Wednesday, February 20, 2008

State cuts trouble Sarvis


Just as Santa Barbara School District officials were getting a firm handle on what its pocket book looked like earlier this year, the State of California announced it would make about $4 billion in cuts to education.
With declining enrollment continuing to plague the district, the forecast for the future looked rocky as it was, with a projected $4.5 million deficit by 2010.

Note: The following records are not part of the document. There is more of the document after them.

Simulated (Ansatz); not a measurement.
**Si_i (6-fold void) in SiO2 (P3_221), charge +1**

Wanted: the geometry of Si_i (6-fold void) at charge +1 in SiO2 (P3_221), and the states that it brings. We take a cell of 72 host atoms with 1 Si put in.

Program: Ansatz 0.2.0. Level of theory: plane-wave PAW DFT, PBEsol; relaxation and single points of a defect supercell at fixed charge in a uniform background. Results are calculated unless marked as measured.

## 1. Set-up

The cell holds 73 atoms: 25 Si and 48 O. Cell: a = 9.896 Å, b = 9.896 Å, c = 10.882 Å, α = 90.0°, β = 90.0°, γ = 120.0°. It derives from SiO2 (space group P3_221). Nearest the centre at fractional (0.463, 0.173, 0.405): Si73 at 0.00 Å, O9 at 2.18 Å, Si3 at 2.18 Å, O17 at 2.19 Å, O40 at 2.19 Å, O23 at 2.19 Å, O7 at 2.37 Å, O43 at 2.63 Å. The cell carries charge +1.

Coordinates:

But now the numbers look far worse, so bad that District Superintendent Dr. Brian Sarvis met with members of the media yesterday to discuss the wide-reaching cuts – about $4 million worth -- that the district will likely have to make this year.
“It’s pretty gloomy,” said Eric D. Smith, the district’s interim assistant superintendent for business. “We’ve got to plan for the worst and hope for the best.”
Smith said it’s possible that the projected $4 million in cuts could increase or decrease as the year drags on. But for now, that’s the number the Board of Education will work with while discussing potential cuts.
He said the $4 million number was settled on after extrapolating what the $4 billion in cuts statewide translated to at the local level.
Smith said $2 million will be cut from the district’s general purpose revenue stream, which can be used for anything, while $900,000 in cuts are expected in “categorical income,” which includes such things as home to school transportation and instructional materials. He said more than $500,000 is expected to be cut from special education, while the remainder will be cut from a number of programs throughout the district that rely on state funding.
While these are the areas that will initially be impacted by what happens at the state level, it will be up to district officials to make cuts wherever they deem appropriate.
By next month, Sarvis said the district will send lay-off notices to teachers as it does each year, but the number of pink slips issued will likely be higher this year.
Sarvis said he did not yet know how many positions could be cut, but noted that in a district with 2,700 employees, which accounts for 85 percent of the total $129 million operating budget, human cuts might be the most logical place to start.
“If we’re looking at cuts we’re looking at cuts to programs and people,” Sarvis said.
He said the school board will begin the task of deciding what and where to cut at their next board meeting on Tuesday Feb. 26.
Last year the district made $2.5 million in cuts to school programs, but ended up re-implimenting about $500,000 worth of these programs after a $2 million budget surplus was unearthed during a spring budget discussion.
Since the budget discrepancy was realized, two top budget officials have resigned from their posts and the district has just recently managed to understand exactly where it stood fiscally.
But if there ever was a feeling of relief on behalf of district officials, it was short lived.
“To be hit with a projection like this throws us back in the need of planning cuts,” Sarvis said.
Smith said the Santa Barbara School Districts won’t be alone in having to make cuts. He said about 50 percent of school districts in California are suffering from declining enrollment and will be faced with making similar cuts.
Sarvis said districts experiencing growth and those that are funded heavily through property taxes will not be hit as hard by the state’s cuts.

1 comment:

Anonymous said...

If enrollment is declining, shouldn't they naturally be paring back?